With Wireless Data Gains, Who Needs Tiered Pricing?
Doing something on wireless data so an image of fiber optic cable or someone using laptop or e-reader via a wireless connection would work.
AT&T and Verizon may be bitter rivals, but first-quarter earnings from the telco titans this week showed both are now deriving a third of their revenue from wireless data services. AT&T continued to reap the benefit of offering the iPhone exclusively, with 2.7 million activations in the quarter, accounting for a third of new customer sign-ups.
But the nation's No. 2 carrier also touted its broader connected-devices strategy, with the number of smartphones, e-book readers, and other mobile machines increasing by 1.1 million to 5.8 million. The company's splashy new "Rethink Possible" ad campaign underscores the shift from voice calling to powering a variety of wireless data services.
All that helped AT&T generate a higher wireless operating income margin -- 29.9% versus 26.9% in the year-earlier period. Verizon's wireless margin also increased (by 0.7%) to 28.9% as the company added 1.5 million net new wireless customers in the quarter, along with 7.3 million data connections to other devices including e-readers and GPS devices.
Verizon also placed a big bet on mobile media during the quarter by shelling out a reported $720 million on a four-year deal with the NFL to distribute live games via mobile starting next season. So while the carriers are investing huge amounts in upgrading their network infrastructure and content offerings, they're already booking financial gains from the surging demand for mobile data access.

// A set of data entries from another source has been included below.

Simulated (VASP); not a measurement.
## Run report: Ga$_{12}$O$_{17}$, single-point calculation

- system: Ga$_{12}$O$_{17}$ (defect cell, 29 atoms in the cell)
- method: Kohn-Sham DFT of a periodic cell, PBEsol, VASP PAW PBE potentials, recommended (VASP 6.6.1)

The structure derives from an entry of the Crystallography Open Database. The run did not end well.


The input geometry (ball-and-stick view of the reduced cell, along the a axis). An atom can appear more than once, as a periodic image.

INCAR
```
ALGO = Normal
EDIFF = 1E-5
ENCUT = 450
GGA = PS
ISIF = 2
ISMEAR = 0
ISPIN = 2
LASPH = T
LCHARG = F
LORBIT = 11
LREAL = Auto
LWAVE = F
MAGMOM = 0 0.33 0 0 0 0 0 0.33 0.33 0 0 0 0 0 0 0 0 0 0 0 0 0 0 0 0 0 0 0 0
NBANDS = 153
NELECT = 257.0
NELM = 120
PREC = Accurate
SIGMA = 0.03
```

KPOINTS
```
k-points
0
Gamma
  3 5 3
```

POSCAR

Nevertheless, both companies have suggested this year that a shift toward tiered pricing on data services is inevitable to curb usage by the heaviest bandwidth-users. In AT&T's earnings conference call Tuesday, CFO Richard Lindner was more circumspect in discussing tiered pricing when asked about it.
But he mentioned factors that would justify the step -- including limited spectrum, increased demand from new devices and applications (hello, iPad), and disproportionately high use from a minority of users.
"So that's kind of the whole thing on data pricing, and it will, I suspect, evolve as we go forward in the industry -- and it'll evolve as applications and devices continue to evolve and data traffic continues to grow," he said. That's a whole lot of evolution, but how pricing will change isn't clear.
If AT&T and Verizon were losing money hand over fist on wireless services it would bolster their arguments for usage-based pricing. But that's not the case -- they're making more than ever from their wireless units and getting better margins. And trumpeting those gains to investors. So what's to complain about?